This February marks the 95th year of the official celebration of Black History Month, a month set aside to acknowledge and honor the work of generations of African Americans who have made a mark on history, and forever changed the American cultural landscape.
Here in HISD, schools across the district celebrate the month with a wide variety of programs and curriculum that help educate students on the impact of Black Americans, both today and throughout our history.
“Teaching our students the history of African Americans in this country is essential to a well-rounded education,” Interim Superintendent Dr. Grenita Lathan said. “We hope that everyone reflects on the people who have indelibly shaped our world and changed the course of history.”

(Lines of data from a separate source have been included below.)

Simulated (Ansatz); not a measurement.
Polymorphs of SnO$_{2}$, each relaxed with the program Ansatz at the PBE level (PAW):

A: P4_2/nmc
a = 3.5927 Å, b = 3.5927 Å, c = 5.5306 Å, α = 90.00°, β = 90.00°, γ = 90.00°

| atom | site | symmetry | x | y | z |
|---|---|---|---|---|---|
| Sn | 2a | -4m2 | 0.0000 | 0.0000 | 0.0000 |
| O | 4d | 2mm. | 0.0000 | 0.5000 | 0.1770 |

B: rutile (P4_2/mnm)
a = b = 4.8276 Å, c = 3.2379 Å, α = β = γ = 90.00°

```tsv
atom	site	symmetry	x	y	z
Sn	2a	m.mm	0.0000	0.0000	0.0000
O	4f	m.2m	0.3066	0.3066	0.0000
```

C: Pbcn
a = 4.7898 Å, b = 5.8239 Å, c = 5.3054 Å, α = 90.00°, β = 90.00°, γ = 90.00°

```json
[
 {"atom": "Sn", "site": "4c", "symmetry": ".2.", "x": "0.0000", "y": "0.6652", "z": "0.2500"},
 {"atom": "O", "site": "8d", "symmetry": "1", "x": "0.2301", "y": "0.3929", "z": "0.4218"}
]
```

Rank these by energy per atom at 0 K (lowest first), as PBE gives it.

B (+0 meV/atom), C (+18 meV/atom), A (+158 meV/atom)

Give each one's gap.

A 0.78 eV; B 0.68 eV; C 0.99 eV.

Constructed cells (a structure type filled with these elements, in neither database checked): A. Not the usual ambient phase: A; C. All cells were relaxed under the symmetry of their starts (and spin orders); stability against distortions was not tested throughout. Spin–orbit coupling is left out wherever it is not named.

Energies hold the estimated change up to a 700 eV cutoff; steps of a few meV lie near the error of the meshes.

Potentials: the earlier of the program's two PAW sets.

The event was first celebrated in February 1926 for just a week, chosen specifically to include the birthdays of both Abraham Lincoln and Frederick Douglass, two pioneers in the plight of African Americans.
The response was immediate and enthusiastic. Black history clubs popped up all over the nation, schools utilized the new resources to educate students, and people from all over endorsed the effort. By the time the Civil Rights Act was enacted in 1964, Black History Month had become a central and vital part of African American life.
A decade later, in 1976, President Gerald R. Ford urged Americans to “seize the opportunity to honor the too-often neglected accomplishments of black Americans in every area of endeavor throughout our history.” So, 50 years after the first effort, the celebration of Black history was extended to a full month.
Since then each American president has issued official proclamations every February to mark Black History Month.
“Even though February is set aside as Black History Month, we hope that our students and teachers learn about the contributions of African Americans throughout the year,” Lathan said. “Houston is one of the most diverse cities in the country, and we hope that our students are able to learn about the full diversity of their home.”